What if we were dark mirrors of each other and where I've grown
overcontrolling you've grown complacent. What if, bought as a servant into a pretty loving home, ownership and control is what love looks like to me, and to you neglected and lonely growing up, love is gratefully taking any scraps of it you’re lent.
By belonging to someone, even if she comes back injured or fails at finding Delgal, she feels like she belongs and is cherished, by owning someone he feels safe in them not leaving him.
She’s what’s tethering him do you see… And he’s the only thing giving her direction and purpose in her state. She needs a compass and he needs a support.
They’re both so out of it 😭 It’s the weirdly intense and unearned mutual trust and reliance on each other?? They’re each other’s weird little comfort codependent teddy bear. Or at least they were headed towards that before SHE DIED THEN HE DIED THEN THEY BOTH FORGOT ABOUT EACH OTHER AND NEVER MET EVER AGAIN. Though she’s also the guard attack hound keeping him safe… And vice versa he heals her and can rewrite her very being with just one wave of his hand. They’re both so so mentally and physically vulnerable both but they cling onto each other. They can’t perceive things accurately but despite it all someway somehow they stumble into something closer to resembling companionship just before they both die. Falin is just that kind and Thistle is just that lonely. Overworked.

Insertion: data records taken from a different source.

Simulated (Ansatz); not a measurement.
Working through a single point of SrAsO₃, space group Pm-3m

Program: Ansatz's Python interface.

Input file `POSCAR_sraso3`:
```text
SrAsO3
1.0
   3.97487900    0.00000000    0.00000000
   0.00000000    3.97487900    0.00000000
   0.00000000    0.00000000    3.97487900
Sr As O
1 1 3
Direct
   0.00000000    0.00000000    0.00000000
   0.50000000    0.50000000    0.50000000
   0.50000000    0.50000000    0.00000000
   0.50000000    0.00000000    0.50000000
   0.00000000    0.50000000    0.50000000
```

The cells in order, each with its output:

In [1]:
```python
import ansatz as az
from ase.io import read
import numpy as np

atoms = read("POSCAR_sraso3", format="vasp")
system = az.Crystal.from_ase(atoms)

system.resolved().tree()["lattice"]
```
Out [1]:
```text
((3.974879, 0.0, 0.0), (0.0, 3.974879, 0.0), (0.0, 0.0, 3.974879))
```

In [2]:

We both haven’t lived for ourselves in a very long time, haven’t we.
They both have a similar devotion to the people they love but again the difference is that Thistle starts overtsepping while Falin is self-effacing. The other difference between them is that people care about Falin <3 People have given up on Thistle long ago, and he has given people reasons to, while people refuse to give up on Falin. Yaad has a mini arc about it dw about it it’s ok he’s not all alone in the end 😭😭 He reached out for Marcille’s hand but they already all wanted to help him, they just had to be given the chance to, Yaad just had to be given the chance to, it’s okay I’m okay
Hey what if we learned to get in touch with our own identity and the world around us and living in the present again through being in the worst codependent situationship ever.
Falin and Thistle sitting in a tree, sucking on flowers together because they’re h-u-n-g-r-y 💕💕💕
I bet he’s only ever thought of flowers as useless ornaments. Weak weeds. But she shows him they’re tasty and useful and good and pretty in their own right too and deserve existing without proving their worth and waaa <33 Thistles…... Did you know thistles taste sweet if you remove the thorns and eat them?
"Even as a chimera, her kind nature remains" you can’t suppress her in the way that matters. You can’t soothe him in the way that matters. It’s doomed. You’re doomed. It’s all doomed. Save me.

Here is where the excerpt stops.